I am not a defender of James Comey, who has just been fired from his position as FBI Director by Donald Trump. Personally, I think Comey should have resigned (or been fired) months ago.
Comey's announcement just 10 days before the 2016 election that he was re-opening the investigation into Hillary Clinton's e-mails inferred that there was something nefarious regarding her e-mails -- and definitely affected the election's outcome. Of course, that turned out to be false (as he would have known if he had just done a perfunctory reading of those e-mails (which were from Huma Abedin -- not Hillary Clinton).
That announcement showed that either Comes used his government position to intentionally affect the presidential election (which would be a violation of federal law), or he exhibited gross incompetence. Either way, he was not worthy of leading this nation's top law enforcement agency.
Trump says he fired Comey because he was not doing a good job (i.e., was incompetent). But that was clearly evident several months ago. If that was the real reason, then Comes should have been fired in January or February.
Trump's firing of Comes at this time, when the investigation into Trump's ties to Russian officials during the 2016 campaign was picking up momentum, stinks to high heaven. It smells a lot like Richard Nixon's firing of special prosecutor Archibald Cox, which was just an effort to block the investigation into Nixon's misdeeds. And indeed, Nixon's action was later included in the articles of impeachment passed by the House of Representatives.
Is Trump pulling a "Nixon" here? Is the firing of Comey an attempting to obstruct the Russia investigation? It certainly looks like that. If the FBI investigation now fizzles out, how are we to know whether there was nothing to be found or his new FBI director was picked to kill the investigation? We can't know, and the perception will be bad for Trump.
There is only one way to insure that a fair and impartial investigation is now conducted. A bipartisan special prosecutor must be appointed (something that was already supported by a huge majority of Americans).
Here is Dan Rather's take on the situation:
Future generations may mark today as one of the truly dark days in American history, a history that may soon take an even more ominous turn.
President Trump's sudden firing of FBI Director James Comey is a matter that should deeply concern every American, regardless of party, partisan politics or ideological leanings.

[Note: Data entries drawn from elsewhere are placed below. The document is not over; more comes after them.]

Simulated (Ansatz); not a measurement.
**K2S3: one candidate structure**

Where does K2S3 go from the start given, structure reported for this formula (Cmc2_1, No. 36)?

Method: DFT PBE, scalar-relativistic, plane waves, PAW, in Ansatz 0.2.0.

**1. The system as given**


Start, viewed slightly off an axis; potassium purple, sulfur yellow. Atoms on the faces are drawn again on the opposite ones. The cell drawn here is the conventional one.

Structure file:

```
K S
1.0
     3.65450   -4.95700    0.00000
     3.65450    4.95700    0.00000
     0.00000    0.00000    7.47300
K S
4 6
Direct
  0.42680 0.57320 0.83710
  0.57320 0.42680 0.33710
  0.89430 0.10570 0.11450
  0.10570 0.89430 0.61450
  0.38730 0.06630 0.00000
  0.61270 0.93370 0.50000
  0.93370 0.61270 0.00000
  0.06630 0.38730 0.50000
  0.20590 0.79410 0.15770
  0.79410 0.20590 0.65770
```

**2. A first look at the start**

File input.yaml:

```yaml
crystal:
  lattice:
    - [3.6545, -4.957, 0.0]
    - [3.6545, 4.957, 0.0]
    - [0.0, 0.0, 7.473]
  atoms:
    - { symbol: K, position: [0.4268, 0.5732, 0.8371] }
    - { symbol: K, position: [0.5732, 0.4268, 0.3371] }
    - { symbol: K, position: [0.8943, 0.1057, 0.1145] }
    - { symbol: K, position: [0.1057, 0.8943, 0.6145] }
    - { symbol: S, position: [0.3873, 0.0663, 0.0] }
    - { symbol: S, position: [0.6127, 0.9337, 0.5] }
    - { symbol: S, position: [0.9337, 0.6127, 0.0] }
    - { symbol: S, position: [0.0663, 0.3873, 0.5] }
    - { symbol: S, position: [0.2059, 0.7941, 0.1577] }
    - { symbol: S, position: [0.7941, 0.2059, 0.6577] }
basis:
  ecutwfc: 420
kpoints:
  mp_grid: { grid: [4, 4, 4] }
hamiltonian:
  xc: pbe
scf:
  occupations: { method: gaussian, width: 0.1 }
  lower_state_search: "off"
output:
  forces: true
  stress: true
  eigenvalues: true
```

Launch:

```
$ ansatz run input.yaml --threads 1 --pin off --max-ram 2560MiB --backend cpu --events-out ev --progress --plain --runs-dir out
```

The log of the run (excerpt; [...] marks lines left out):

The independence of our law enforcement is at the bedrock of our democracy. That independance, already grievously shaken under the brief tenure of Attorney General Jeff Sessions, is now shattered by uncertainty.
The firing of an FBI Director is always a very serious matter in normal times. But these times aren't normal. Far from it. The Bureau is engaged in one of the most important and perilous investigations of this or any other presidency—the investigation of connections between the Trump election campaign and the Russian government.
The questions mount and the shadow grows darker. What were those connections? What did Mr. Trump know about them and when did he know it? How can the President explain the serious allegations against his former National Security Advisor Michael Flynn? And what is President Trump hiding in this regard? It’s imperative that the nation—We The People—get answers to those questions. It will take time, but the process must start now.
A politicized FBI is the last thing we need as we struggle through the maze of lies, concealment and ever-deepening mysteries. The last time a President fired prosecutors who were investigating him was Richard Nixon during the widespread criminal conspiracy known for short as “Watergate.” We all know how that turned out. In real ways, this potential scandal and coverup are much graver. We are talking about the very security of the United States and the sanctity of our republic.
Thomas Paine famously wrote in 1776: "These are the times that try men's souls. The summer soldier and the sunshine patriot will, in this crisis, shrink from the service of their country; but he that stands by it now, deserves the love and thanks of man and woman. Tyranny, like hell, is not easily conquered; yet we have this consolation with us, that the harder the conflict, the more glorious the triumph. "
I see this as having the potential for a similar reflection point in our American story. If there is a cover up, if our nation is at the risk that has certainly been more than suggested, it is incumbent upon everyone who claims to love this nation to demand answers.
We need a special prosecutor. We need an independent investigation. There is, obviously, much we don’t know about what has just happened, why it happened and why now. Just as obviously there is much more, so much more that we need know. We need to damn the lies and expose the truth.